Attorneys at border: Poland failed to implement ECtHR judgment
The Warsaw Bar Council, Helsinki Foundation for Human Rights and Association for Legal Intervention have issued a joint communique concerning the case of a foreign national turned away at the border crossing in Terespol in contravention of an order made by the European Court of Human Rights, which requested cessation of such procedures.
The ECtHR decided that Poland should not return a refugee who wanted to submit an application for international protection at the Polish-Belorussian border crossing station in Terespol before 22 June. During that time, the Strasbourg Court will have an opportunity to collect necessary information about the case and complete the formalities. The ECtHR asked the Polish Government to answer several questions regarding the domestic procedure for accepting asylum applications. The interim measures were granted on grounds that the foreigner’s return to Belarus may result in his deportation to Russia, where he may be exposed to torture as well as inhuman and degrading treatment. In the past, the foreign national made 27 attempts to submit an asylum application.
The Court responded to the applicant’s motion within hours, ordering the cessation of his return. Although the Polish Government had been notified of the interim measures an hour before the departure of a train to Brest, the foreign national was returned to Belarus. Such a situation has happened once before.
On the next day, the foreigner reappeared at the Terespol border crossing station. From the early hours of that day, the foreigner’s attorney Sylwia Gregorczyk-Abram repeatedly notified both the Headquarters of the Border Guards and the Border Guard station at Terespol that her client would appear at the border crossing, requesting his admission in accordance with the wording of the interim measures issued by the Strasbourg Court. However, the Polish Government has failed to perform this legal obligation. The foreign national was searched and asked about who helped his to draw up the documents, how did he find a lawyer and how much did he pay her. A copy of the interim measures the foreigner has was taken away from him. He was returned to Belarus on the 11.25 train.

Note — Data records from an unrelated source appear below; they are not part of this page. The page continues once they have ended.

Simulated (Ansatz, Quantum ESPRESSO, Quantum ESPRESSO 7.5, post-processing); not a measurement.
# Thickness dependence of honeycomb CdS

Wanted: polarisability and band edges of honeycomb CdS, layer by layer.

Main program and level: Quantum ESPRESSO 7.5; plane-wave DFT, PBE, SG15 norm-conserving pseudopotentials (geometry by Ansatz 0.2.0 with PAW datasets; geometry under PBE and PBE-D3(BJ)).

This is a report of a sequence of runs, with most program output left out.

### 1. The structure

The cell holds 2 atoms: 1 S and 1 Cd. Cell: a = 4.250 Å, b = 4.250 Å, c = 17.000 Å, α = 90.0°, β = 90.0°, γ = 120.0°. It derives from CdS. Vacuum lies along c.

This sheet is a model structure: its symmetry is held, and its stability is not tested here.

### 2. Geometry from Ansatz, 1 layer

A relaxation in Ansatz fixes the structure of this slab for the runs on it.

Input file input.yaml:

The actions of the Border Guard are in direct contravention of a decision of the ECtHR and as such constitute a violation of Article 34 of the European Convention on Human Rights. Moreover, such actions are another example of the practice of refusing to receive foreign nationals’ applications for international protection and returning them to Belarus, which is contrary to international law. The behaviour of the Border Guard officers working at the Terespol station, who refused to receive the foreigner in Poland despite having been ordered to do so by the ECtHR, may also be treated as and abuse of a public official’s powers, the offence under Article 231 of the Polish Criminal Code.